Default: The Student Loan Documentary’s Facebook page related a couple interesting links:
(1) Melissa Linton, “USC Ranked 7th for Debt by CNBC,” in The Daily Trojan
So USC’s graduates carry an average $36,787 in debt. Its law students are charged $10,000 more than they were seven years ago.
(2) Sharona Coutts, “House Passes Amendment to Block Funding of Oversight Measure for For-Profit Schools,” in ProPublica
Arch-nemeses of higher education reform, representatives Virginia Foxx (R-NC) and John Kline (R-MN) sponsored a bill to defund any attempt to monitor enforcement of the yet-to-be-adopted “Gainful Employment Rule” to federal lending to for-profits. Coutts doesn’t believe it’ll pass the Senate, though. If conservatives were serious about balancing the budget, they’d cut the entire federal lending program and change the bankruptcy code to allow student debtors to restructure and spend their money on things they need.
Which leads me to…
(3) Richard Vedder, “From Wall Street to Wal-Mart: Why College Graduates Are Not Getting Good Jobs,” in Center for College Affordability
Dr. Vedder slipped this past me a couple months ago. A very quick and good read.

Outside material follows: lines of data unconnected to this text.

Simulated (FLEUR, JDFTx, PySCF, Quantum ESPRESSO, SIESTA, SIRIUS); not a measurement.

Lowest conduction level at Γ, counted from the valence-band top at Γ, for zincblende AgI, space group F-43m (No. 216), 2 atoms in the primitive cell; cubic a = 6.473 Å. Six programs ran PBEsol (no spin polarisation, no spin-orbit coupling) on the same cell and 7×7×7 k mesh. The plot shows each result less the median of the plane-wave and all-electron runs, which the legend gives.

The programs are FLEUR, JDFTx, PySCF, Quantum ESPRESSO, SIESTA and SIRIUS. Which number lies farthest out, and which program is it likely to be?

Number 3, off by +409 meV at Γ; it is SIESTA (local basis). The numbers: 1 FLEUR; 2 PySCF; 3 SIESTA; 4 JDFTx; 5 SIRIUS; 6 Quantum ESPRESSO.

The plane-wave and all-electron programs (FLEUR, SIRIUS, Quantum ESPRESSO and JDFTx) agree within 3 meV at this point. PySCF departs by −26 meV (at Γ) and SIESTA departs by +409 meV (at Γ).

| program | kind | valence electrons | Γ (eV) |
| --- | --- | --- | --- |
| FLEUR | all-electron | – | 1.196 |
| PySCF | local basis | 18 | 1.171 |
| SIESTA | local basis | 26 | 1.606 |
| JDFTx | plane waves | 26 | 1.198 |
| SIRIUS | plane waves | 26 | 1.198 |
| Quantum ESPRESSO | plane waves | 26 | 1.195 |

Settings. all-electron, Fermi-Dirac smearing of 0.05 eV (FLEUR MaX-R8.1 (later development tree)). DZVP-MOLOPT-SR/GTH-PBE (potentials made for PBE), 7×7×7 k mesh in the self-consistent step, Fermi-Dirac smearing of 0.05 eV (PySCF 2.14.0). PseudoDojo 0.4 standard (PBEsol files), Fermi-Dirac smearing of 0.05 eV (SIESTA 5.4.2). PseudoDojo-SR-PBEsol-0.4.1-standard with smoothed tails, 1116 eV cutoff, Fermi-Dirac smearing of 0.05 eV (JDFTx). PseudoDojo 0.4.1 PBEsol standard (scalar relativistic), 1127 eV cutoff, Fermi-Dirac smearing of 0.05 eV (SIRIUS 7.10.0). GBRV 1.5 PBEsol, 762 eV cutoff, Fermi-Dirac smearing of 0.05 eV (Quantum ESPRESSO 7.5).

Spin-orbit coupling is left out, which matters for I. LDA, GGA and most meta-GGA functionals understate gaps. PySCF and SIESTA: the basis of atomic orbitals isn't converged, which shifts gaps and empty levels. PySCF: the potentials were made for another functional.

Here’s your quote of the day:
[R]ecent efforts by President Obama’s U.S. Department of Education to enact and enforce “gainful employment” rules primarily on for-profit higher education institutions are misguided. This report has shown clearly that severe gaps exist between college-level training and labor-market job opportunities for graduates. Underemployment is a persistent problem permeating throughout all of American higher education and is by no means limited to only one sector. Using for-profit institutions as a scape-goat fails to address the full-extent of this problem.